Preferably, the processing unit is a microprocessor-based equipment with memory and other required peripherals.

In use, a call initiated in any of the buildings by a mobile cellular telephone is received by the DAS system, transferred to the cellular base station and further transferred to the cellular core network (not shown), where the dialed number is decoded, and a channel frequency and time slot (or code) are assigned to the call in well-known procedures. If the dialed number is an emergency number (e.g. 911) this information (of the call being an emergency call) plus the channel frequency and time slot (or code) of the call are provided to all the LIUs connected to the respective cellular base station through which the call was received. Each LIU, connected to a respective BU, is then tuned to the provided channel frequency and time slot (or code), and operated to scan through the inputs of all the RHUs connected to the respective BU. The LIU then determines which of the RHUs connected to the respective BU received the call, by measuring the energy at a tuning window defined by the provided channel frequency and time slot (or code). Since each RHU is assigned to a specific building/floor/area, the system can locate the building and/or floor and/or area from which the emergency call was originated.

An alternative technique may be used in order to shorten the time required for identification. According to this technique, the receiver (e.g. 312) in a LIU (e.g. 310) continuously monitors the output of the RHUs connected to its associated BU (e.g 302) and registers the characteristics (frequency/time slot/code) of the received signals. The receiver functions in this case like a well-known spectrum analyzer that searches a given frequency band in which the cellular transmissions are made, identifies received signals and records them. Whenever the information on an emergency call is provided to the LIU, the LIU searches its records for matching characteristics (i.e. same frequency/time slot/code) and responds immediately with the designation of the RHU that received the signal.

While the invention has been described with respect to a limited number of embodiments, it will be appreciated that many variations, modifications and other applications of the invention may be made.

Claims

1. A system for accurate locating of a mobile cellular telephone in an indoor environment, comprising:

a. a distributed antenna system (DAS) that includes at least one remote hub unit (RHU) connected to at least one antenna located in a known area of the indoor environment; and

b. at least one location identification unit (LIU) coupled to said DAS and operative to extract a location of the mobile cellular telephone from radio frequency (RF) signals obtained from said DAS.
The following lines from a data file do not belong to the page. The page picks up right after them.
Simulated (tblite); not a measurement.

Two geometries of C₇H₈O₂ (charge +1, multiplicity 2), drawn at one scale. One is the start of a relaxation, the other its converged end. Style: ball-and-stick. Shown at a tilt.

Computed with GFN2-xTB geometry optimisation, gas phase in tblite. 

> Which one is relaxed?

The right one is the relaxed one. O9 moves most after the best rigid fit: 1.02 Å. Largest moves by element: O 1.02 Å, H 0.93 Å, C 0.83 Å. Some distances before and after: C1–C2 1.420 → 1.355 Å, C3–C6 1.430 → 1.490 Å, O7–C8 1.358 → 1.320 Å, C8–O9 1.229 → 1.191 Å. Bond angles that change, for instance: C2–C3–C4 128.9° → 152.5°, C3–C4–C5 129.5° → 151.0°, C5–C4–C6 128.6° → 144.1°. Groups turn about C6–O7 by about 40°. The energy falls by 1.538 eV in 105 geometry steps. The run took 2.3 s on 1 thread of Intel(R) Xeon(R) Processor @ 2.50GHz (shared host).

2. The system of claim 1, wherein said DAS includes at least one base unit (BU) coupled to said at least one RHU and to a cellular base station and operative to receive said RF signals through said at least one RHU and to provide said RF signals to said at least one LIU, and wherein said LIU includes:

i. a receiver operative to receive said RF signals from said at least one BU; and

ii. a processor coupled to said receiver and operative to process said RF signals and to obtain respective signal energies, said processor further operative to communicate bi-directionally with at least one external system that provides emergency call parameters required to tune said receiver to a specific tuning window,

whereby said at least one LIU identifies the RHU that received said emergency call by identifying the RHU with the highest signal energy in said specific tuning window, thereby providing the location from which the emergency call was originated.

3. The system of claim 2, wherein said external system includes a location identification system for a macro-network

4. The system of claim 2, wherein said external system includes a subsystem of a cellular network.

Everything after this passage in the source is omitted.